Fig. 4 TD-DFT calculations in vacuum and solvent vs. experiments. (Left) Vertical excitation energy with maximum oscillator strength from solvent-corrected TD-DFT versus peak wavelength of maximum absorption from experiment, (Center) vertical excitation energy with maximum oscillator strength from vacuum TD-DFT versus peak wavelength of maximum absorption from experiment, (Right) vertical excitation energy with maximum oscillator strength from solvent-corrected TD-DFT versus vertical excitation energy with maximum oscillator strength from vacuum TD-DFT. In each plot, MAEreg refers to the adjusted MAE value after performing a simple linear regression. Similar plots are shown in Fig. S4† with data points across all three plots corresponding to the same measurements. The linear regression equations for each plot above are as follows: (Left) λexpt,solv = 1.69λtddft,solv − 238.24, (Center) λexpt,solv = 1.82λtddft,vac − 226.82, and (Right) λtddft,solv = 1.18λtddft,vac − 32.86. |
Although the combination of vacuum TD-DFT and a simple linear model performs well with respect to the experimental ground truth (MAE = 24.9 nm), the computational cost of TD-DFT may limit its applicability on large datasets. Nevertheless, this sets a baseline for the accuracy of computational methods in general when predicting this property.
We trained a D-MPNN and FFNN on 80-10-10 random splits of 28772 vertical excitation energies from our full set of vacuum TD-DFT calculations. This model achieved a test MAE of 0.12 eV (14.99 nm), and the predictions are shown in Fig. S12.† This model became the auxiliary model used in the ChempropMultiFidelity approach for the remainder of this work.

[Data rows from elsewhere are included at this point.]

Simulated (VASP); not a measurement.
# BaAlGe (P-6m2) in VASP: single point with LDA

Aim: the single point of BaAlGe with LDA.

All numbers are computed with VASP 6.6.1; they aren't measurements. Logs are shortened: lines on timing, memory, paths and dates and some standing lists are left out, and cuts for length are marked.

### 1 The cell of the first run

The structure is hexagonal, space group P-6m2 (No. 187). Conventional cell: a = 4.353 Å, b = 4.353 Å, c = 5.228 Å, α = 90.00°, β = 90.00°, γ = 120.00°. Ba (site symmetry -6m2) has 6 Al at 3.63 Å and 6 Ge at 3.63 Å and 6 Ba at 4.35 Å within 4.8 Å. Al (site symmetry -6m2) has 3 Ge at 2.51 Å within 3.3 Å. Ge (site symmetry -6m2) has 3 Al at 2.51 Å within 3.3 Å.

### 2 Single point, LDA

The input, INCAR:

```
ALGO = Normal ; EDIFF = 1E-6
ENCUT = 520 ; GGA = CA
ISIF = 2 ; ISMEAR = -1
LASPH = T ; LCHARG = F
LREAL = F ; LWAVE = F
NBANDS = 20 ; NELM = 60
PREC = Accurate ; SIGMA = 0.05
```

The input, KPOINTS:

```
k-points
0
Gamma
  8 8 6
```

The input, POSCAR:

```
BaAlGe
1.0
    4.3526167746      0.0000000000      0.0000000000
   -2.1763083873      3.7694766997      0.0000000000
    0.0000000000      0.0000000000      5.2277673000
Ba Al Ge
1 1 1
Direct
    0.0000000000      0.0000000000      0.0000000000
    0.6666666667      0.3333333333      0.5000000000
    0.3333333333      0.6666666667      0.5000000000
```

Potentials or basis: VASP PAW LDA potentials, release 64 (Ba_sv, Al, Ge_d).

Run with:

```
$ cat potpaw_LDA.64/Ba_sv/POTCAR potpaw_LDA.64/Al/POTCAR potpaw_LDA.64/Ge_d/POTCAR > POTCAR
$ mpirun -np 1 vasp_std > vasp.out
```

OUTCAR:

The three ML methods we benchmarked are all able to match or exceed the accuracy of the linear regression on the vacuum TD-DFT result, but their ability to do so is heavily influenced by the strategy used to split the data into training, validation, and test sets (Fig. 5). All three methods achieve a MAE under 10 nm when splitting by dye–solvent pair. For GBRT, this is similar to what Ju et al. observed in their predictions on the ChemFluor dataset (test set MAE of 10.46 nm). Performance worsens to MAEs of 13–21 nm when splitting by dye molecule and to 18–27 nm when splitting by dye scaffold. ChempropMultiFidelity achieved a test RMSE of 27.47 nm using the SolventMPNN representation and scaffold splits. This outperforms the graph-convolutional networks (GCN) approach of Joung et al., who reported a test RMSE of 31.6 nm on random splits. Across all three splitting strategies, ChempropMultiFidelity and Chemprop perform better than GBRT. ChempropMultiFidelity performs better than Chemprop on the two more rigorous splitting strategies. This indicates that the Chemprop and ChempropMultiFidelity methods have generalizability superior to that of GBRT.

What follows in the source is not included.